Is it any wonder, then, that the human population, approximately 6.1 billion strong as of 2001 and growing at the rate of about 1.2% per year, exerts an increasingly significant impact on its environment - the entire planet? Human population has experienced an unprecedented explosion in the last 200 years. Consider that the world's population did not reach one billion until around 1800, but the second billion was added by 1925, and the third by 1959. Human population is forecast to swell to approximately nine billion by the year 2050. With this rapidly growing population comes an increasing anthropogenic, or human-induced, impact on our planet's weather and climate.
Figure 17.1a is a nighttime composite visible image of the earth from space, while Figure 17.1b is a close-up of the United States. On a global scale, the continents are outlined by the lights of cities as well as by fires ablaze at the ground. These lights, whether natural or artificial, are powered predominantly by the burning of carbon-rich natural resources such as coal, oil, and wood. In the process, gases and particles enter the atmosphere, changing the air's composition and radiative properties. At the same time, earth's surface is being altered, modifying the natural exchanges of energy (and mass, such as water) between ground and air.

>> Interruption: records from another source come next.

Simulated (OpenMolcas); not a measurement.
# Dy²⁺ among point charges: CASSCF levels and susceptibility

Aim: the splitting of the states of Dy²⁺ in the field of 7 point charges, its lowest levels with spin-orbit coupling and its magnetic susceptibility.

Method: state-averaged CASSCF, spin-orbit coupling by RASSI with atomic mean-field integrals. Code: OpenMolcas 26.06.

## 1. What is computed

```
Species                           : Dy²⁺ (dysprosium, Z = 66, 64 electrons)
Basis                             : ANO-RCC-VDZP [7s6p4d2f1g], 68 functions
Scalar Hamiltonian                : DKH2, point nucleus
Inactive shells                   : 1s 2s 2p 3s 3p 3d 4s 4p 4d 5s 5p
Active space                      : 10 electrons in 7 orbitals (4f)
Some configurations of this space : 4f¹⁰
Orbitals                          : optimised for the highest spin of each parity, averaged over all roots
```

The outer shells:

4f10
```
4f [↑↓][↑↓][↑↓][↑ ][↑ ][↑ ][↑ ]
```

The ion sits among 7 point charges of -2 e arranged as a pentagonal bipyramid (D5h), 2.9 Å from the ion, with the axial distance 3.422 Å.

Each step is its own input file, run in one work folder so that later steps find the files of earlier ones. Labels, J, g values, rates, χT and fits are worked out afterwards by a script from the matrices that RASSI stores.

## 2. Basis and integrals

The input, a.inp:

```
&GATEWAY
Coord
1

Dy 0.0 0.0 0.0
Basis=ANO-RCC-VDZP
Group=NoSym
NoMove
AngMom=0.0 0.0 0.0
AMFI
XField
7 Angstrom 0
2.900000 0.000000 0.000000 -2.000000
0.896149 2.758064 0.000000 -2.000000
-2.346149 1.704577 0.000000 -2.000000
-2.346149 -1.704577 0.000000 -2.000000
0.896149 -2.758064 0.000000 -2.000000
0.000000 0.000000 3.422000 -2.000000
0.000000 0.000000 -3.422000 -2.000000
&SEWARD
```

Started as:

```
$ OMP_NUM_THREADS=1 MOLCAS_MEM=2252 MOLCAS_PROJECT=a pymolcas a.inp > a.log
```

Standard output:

In many ways, the old saying that "everybody talks about the weather but nobody does anything about it" is no longer valid. Although we cannot yet disarm a tornado or energize a particular cumulus cloud to produce rain on a specific plot of parched ground, we are, sometimes unintentionally, altering the environment. The discharge of a smokestack contributing to the formation of fog (see Color Plate 17.A) is an unmistakable example of this human imprint on the atmosphere, while the soot-stained snow around the Siberian industrial city of Troisk, seen in Figure 17.2, clearly illustrates our footprint on the earth's surface. In this chapter, we explore the reaches of this human impact on weather and climate, considering global, regional, and local effects. In the process, we will travel from the tropical rain forests of the Amazon to the brutal cold of the stratosphere high above Antarctica.